As you’ve probably heard, tuneful talent is kind of Seattle’s thing. From the hopping jazz age through the groovy 60s, the early days of hip-hop, the rise of grunge, and the chart toppers of today, there is no shortage of local icons who have carved their legacies onto Emerald City stages.

But who would go on your own Seattle Music Mt. Rushmore? (Or Mt. Rainier, if you’d prefer.)

The finalists

Rock on, Emerald City. You gave us great choices.

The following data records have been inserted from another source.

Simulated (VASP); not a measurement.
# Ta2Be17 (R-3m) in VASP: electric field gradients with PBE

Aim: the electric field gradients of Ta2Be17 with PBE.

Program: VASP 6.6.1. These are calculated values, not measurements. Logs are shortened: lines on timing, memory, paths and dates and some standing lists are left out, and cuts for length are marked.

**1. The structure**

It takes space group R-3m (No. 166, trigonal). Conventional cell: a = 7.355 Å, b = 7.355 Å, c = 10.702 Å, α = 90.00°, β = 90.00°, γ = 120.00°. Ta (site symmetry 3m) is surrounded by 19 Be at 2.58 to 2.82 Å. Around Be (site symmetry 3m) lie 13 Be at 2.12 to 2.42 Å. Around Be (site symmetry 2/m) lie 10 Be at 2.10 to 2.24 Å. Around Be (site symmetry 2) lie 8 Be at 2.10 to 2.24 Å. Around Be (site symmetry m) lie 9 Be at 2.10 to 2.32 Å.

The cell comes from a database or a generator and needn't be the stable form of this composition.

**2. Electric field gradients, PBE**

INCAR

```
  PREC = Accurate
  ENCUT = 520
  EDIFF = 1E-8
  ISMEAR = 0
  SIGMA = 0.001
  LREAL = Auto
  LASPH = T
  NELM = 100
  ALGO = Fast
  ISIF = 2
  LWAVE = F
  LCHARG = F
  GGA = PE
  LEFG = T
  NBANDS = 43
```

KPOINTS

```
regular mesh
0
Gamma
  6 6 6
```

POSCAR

Here are the 10 finalists you all can choose from.

  • Jimi Hendrix
  • Kurt Cobain
  • Heart
  • Quincy Jones
  • Brandi Carlile
  • Chris Cornell
  • Sir Mix-a-Lot
  • Macklemore
  • Ben Gibbard
  • Kenny G

Time to cast your ballot. We’ll end the vote at midnight on Tuesday, July 4.

The challenge

With summer concert season in full swing, we’re looking to find out which four local music legends you would immortalize above all others in our imaginary sculpture, replacing the likes of Thomas Jefferson and Teddy Roosevelt (who, truth be told, had no rhythm at all).

A few loose rules before you jot down your list:

  • Each nominee should have strong Seattle roots (either they were born and raised here like Jimi Hendrix, or made their name locally like Kurt Cobain).
  • Though individual performers are preferred, you can nominate a full band if you feel like the group had a major collective impact. Composers like Quincy Jones count, too.
  • Feel free to submit more than one list if so inspired (perhaps by genre) — just know we’re going to eventually chisel things down.

We’ll open the nominees until Sunday, June 25, and then put the top 10 names submitted into a ballot.
The top four vote-getters from that ballot will then be featured in a special newsletter celebrating their achievements, with — of course — visuals of what we think their mountain would look like.

If you need help brainstorming, go ahead and consult online lists of various local musicians (we won’t tell).